Used for four interview elements per day by the IBC TV News, the VRT Live IP studio has been a focal point for the world’s broadcasters. Just before IBC, it was used to make 60 live programmes and 200 clips went on air.

The two people associated with the success of the Sandbox project – founder Michel De Wolf and lead instigator Karel De Bondt of VRT – have offered visitors a first phase in which SDI over IP is the norm, but things are moving fast.

“Today in SDI we have video and audio embedded, but we will separate them and have elementary streams, and very important is the auto discovery that will happen. Finally, I hope we will get there in virtualisation,” said De Wolf. “With SMPTE 2110, we finally have a good standard for intercommunication and transporting our live scenes.

The whole industry should embrace virtualisation.”

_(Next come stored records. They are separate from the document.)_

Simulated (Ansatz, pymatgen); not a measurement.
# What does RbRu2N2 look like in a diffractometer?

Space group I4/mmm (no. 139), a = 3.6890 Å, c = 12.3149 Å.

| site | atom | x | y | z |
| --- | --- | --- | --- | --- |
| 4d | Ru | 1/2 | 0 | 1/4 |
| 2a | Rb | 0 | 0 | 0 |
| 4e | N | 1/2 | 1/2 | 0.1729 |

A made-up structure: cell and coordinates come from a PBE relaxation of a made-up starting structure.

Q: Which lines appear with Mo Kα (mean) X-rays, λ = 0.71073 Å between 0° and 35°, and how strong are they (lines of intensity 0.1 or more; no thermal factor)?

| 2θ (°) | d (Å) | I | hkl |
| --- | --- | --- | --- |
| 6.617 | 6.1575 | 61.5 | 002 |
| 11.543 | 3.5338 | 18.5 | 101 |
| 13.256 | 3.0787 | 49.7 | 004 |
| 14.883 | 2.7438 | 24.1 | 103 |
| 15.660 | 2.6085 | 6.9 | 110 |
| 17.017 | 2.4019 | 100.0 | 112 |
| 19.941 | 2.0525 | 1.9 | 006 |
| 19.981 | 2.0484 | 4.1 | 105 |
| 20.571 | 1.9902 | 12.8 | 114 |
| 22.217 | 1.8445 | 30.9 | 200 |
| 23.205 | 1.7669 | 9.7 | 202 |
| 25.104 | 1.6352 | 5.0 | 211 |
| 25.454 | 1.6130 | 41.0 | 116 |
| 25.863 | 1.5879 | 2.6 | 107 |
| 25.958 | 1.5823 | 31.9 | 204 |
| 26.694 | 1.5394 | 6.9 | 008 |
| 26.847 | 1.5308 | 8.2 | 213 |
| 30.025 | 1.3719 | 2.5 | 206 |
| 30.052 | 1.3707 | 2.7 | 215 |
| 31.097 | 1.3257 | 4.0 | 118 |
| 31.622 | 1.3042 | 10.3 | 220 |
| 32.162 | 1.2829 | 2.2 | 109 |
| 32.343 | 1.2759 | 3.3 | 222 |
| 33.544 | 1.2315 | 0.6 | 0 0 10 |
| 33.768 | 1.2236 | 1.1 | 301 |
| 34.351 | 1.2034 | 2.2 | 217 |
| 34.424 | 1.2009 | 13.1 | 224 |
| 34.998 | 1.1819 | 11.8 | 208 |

De Bondt said: “We have reached a milestone where we can have a fully operational TV studio. We can do sharing of equipment. As a broadcaster we now know that this technology is mature enough to use in day-to-day production.

“To transform broadcasters into the internet age, we will need IP. If you want to make TV but you want to deliver all your signals and your metadata to the end-user so that he can compile his own TV show ‘a la carte’, you want to interact with the end users.

Or you may want to use many kinds of camera sources in many formats and mix in VR; I think you need IP,” he added.